Winning Taylor fight could open up doors for hall of fame for me in future - Jose Ramirez

Winning Taylor fight could open up doors for hall of fame for me in future - Jose Ramirez

Winning Taylor fight could open up doors for hall of fame for me in future - Jose Ramirez

Beating Josh Taylor on Saturday night means more to Jose Ramirez than remaining undefeated and adding two more 140-pound championships to his collection.

The 28-year-old Ramirez can become the first fully unified champion of Mexican descent in any division during boxing’s four-belt era. The proud Mexican-American also feels winning this career-defining fight should strengthen his legacy to the point it would warrant consideration for the International Boxing Hall of Fame when he retires.

Ramirez (26-0, 17 KOs), a 2012 U.S. Olympian from Avenal, California, and Taylor (17-0, 13 KOs), of Prestonpans, Scotland, will fight for Ramirez’s WBC and WBO belts and Taylor’s IBF and WBA championships. Their 12-round main event will be broadcast by ESPN from The Theater at Virgin Hotels Las Vegas.

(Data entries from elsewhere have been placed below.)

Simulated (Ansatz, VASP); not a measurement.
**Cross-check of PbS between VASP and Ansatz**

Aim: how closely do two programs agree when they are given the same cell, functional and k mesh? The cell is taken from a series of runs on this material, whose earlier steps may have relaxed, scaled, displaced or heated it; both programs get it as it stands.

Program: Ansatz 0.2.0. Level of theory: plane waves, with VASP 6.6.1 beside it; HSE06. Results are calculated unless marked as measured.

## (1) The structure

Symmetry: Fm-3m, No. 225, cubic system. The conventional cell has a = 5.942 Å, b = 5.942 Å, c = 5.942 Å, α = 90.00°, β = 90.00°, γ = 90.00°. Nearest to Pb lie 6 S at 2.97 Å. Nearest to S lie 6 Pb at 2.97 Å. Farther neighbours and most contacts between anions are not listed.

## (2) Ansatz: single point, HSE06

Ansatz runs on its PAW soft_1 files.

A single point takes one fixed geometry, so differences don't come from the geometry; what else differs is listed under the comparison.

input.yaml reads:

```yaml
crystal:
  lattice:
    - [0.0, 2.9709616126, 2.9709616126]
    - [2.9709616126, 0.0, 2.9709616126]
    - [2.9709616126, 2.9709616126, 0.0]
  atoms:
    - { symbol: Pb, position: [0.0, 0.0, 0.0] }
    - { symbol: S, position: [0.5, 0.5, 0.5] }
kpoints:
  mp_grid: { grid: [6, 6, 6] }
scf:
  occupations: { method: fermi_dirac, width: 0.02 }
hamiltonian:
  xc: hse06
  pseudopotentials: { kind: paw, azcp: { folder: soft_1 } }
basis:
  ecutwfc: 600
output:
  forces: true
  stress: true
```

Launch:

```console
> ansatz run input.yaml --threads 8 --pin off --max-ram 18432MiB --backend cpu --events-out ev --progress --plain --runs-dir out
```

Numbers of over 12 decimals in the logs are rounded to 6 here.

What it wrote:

“This is a fight that’s gonna bring a lot of glory to myself, to my family,” Ramirez said during a conference call Tuesday. “And it’s gonna make me the first Mexican fighter, [of] Mexican descent, Mexican-American fighter, to become undisputed world champion in the history of boxing. So, this is a historical fight for me as well. You know, this could open up the doors for the Hall of Fame for me in the future.

“You know, this is something that will put me in the books as one of the best to ever put on some boxing gloves, you know? This is a big fight for me and it’s a fight that not only brings glory to the Mexican people in Mexico, but also to all the hardworking immigrants in the United States, as I’m a proud immigrant myself.”

The biggest win of Ramirez’s career thus far is his sixth-round stoppage of previously unbeaten WBO champ Maurice Hooker (27-2-3, 18 KOs) in their title unification bout in July 2019 at College Park Center in Arlington, Texas. He has made four defenses of the WBC crown he won in March 2018, when Ramirez out-pointed Amir Imam (22-3, 19 KOs) to take the then-vacant championship at Madison Square Garden’s Hulu Theater.

Handicappers have established Taylor as more than a 2-1 favorite over Ramirez, who hasn’t lost in nearly nine years. The winner will join Terence Crawford as the only fully unified champions in the history of the 140-pound division.

Ramirez-Taylor will headline a three-bout broadcast on ESPN.

Jose Zepeda (33-2, 26 KOs, 2 NC), a 140-pound contender from La Puente, California, is scheduled to face Philadelphia’s Hank Lundy (31-8-1, 14 KOs) in the 10-round co-feature. Elvis Rodriguez (11-0-1, 10 KOs), a junior welterweight prospect from the Dominican Republic, is set to square off against Chicago’s Kenneth Sims Jr. (15-2-1, 5 KOs) in the eight-round opener of ESPN’s telecast, which will start at 8:30 p.m. EDT.